Learning Styles Assessments: Can They Help You?

Learning Styles Assessments: Can They Help You?

Do you know what kind of learner you are? There are a number of assessments that you can take to help you identify your learning style(s), whether visual, aural, or kinesthetic, in order to improve your learning outcomes. There are also other ideas of what constitutes learning styles: Howard Gardner’s multiple intelligences has 8 (verbal-linguistic, mathematical-logical, interpersonal, intrapersonal, visual-spatial, bodily-kinesthetic, musical, and naturalistic), David Kolb’s experiential learning has 4 (diverging, assimilating, converging, accommodating), and Neil Fleming’s VARK has 4 (visual, aural, reading/writing, kinesthetic), which is probably the most widely used variant.

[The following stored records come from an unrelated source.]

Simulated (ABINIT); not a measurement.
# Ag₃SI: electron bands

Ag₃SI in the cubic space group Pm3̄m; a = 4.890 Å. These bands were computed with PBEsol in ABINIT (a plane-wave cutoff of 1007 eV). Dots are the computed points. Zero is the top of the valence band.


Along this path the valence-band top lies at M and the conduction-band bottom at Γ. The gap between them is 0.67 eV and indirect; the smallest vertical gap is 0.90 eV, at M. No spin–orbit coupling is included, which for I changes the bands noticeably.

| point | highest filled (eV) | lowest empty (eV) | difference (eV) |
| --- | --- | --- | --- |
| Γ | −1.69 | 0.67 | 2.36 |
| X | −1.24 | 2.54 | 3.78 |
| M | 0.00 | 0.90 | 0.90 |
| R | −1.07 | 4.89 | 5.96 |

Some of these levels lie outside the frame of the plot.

However, all of these have one thing in common: they are good theories about how we learn, but there remains scant evidence that learning according to your learning style has any statistically significant impact on studying and learning outcomes. Despite this fact, many educators the world over still buy into and sell students on this concept. Why is that?

There is a certain appeal to the notion that you are a visual or auditory learner, as opposed to someone who learns best through rote memorization of written materials – it makes learning sound more dynamic, interesting and perhaps fun. Further, current teaching approaches emphasize the need to vary inputs in order to achieve better results. But, if there is virtually no difference between the outcomes of learners who focus on their learning styles – according to whichever inventory, questionnaire or assessment they filled out – then it feels like a bit of a stretch.

So, do all of the theories and research about learning styles become a moot point? According to a recent article in The Atlantic, you can still learn about your own preferences related to learning, but that does not correlate to helping you learn better. The evidence based on experimental studies shows that identifying a learning style and using that as a filter for learning does not improve but, in some cases, may actually hinder learning. However, this is not to suggest that people do not learn well using a variety of materials (visual, aural, written). In fact, most research in applied linguistics, pedagogy, cognitive science and psychology related to education agrees that different media/inputs reinforce the learning process (for example, the older dual-coding theory). That research will be discussed in a subsequent article. For now, take the VARK assessment and judge for yourself: does the result capture your learning preference or is it something more fundamental to how you learn?